CRYSTAL BEACH, Texas — Anne Willis, a lifelong resident of Bolivar Peninsula, moved back to her hometown of Crystal Beach nearly three months after Hurricane Ike.
The storm had shattered homes, leaving only concrete slabs and splintered wooden beams. Electricity had just returned, but at night it was so dark that paper bags floating in the sea breezes resembled ghosts. Services at one church were held for six months under a white tent along a highway.
“There were only 100 people here. Our grocery store had been reopened in an RV,” said Willis, a real estate agent. “I thought it was terrible. How are we going to get through this?”
Ike made landfall near the island city of Galveston in the early-morning hours of Sept. 13, 2008. A year later, Willis and other southeastern Texas residents are surprised and grateful for the progress they have made in coming back from Ike, the costliest natural disaster in Texas history.
Ike’s powerful storm surge, as high as 20 feet, and its 110 mph winds caused more than $29 billion in damage, destroying thousands of homes and fouling farmland and ranches with saltwater from the Gulf Coast through Houston, 50 miles inland.
Now, a “building boom” of residential and vacation homes is underway on the peninsula where many Texans get their beach time.
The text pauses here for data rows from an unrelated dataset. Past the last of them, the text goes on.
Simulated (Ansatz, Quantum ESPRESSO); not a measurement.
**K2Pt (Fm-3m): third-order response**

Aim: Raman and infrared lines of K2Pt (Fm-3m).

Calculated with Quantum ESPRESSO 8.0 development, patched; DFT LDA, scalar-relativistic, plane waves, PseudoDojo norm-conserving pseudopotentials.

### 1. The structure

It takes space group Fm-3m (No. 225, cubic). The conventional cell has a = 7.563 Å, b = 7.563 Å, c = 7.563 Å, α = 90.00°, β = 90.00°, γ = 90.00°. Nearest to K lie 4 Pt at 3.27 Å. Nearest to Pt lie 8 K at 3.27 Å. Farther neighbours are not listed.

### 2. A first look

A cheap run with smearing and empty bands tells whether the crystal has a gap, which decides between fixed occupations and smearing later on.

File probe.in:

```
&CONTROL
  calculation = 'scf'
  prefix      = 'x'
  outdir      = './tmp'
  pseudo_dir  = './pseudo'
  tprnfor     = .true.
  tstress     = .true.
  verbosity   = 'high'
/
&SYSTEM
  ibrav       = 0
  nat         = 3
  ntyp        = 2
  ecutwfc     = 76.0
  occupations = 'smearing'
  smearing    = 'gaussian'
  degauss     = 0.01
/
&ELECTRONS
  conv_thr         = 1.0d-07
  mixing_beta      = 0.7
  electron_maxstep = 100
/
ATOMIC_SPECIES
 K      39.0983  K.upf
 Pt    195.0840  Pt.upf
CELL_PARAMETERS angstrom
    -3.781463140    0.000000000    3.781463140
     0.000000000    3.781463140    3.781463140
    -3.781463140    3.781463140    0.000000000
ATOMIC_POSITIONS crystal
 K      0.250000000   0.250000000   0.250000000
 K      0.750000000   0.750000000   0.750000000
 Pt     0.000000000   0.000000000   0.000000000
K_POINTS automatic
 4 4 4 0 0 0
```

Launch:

Willis estimates about half of Bolivar’s 4,000 residents have returned and between 400 and 500 new homes have been constructed, but the houses aren’t going up fast enough for the rest of the population to return.
Mayor Kirk Roccaforte said 65 percent to 70 percent of Bridge City’s housing is back up as well as 95 percent of its businesses.
But there are still about 600 Federal Emergency Management Agency-provided mobile homes in the city, down from a peak of 1,700. Roccaforte himself has been living in a FEMA trailer since November.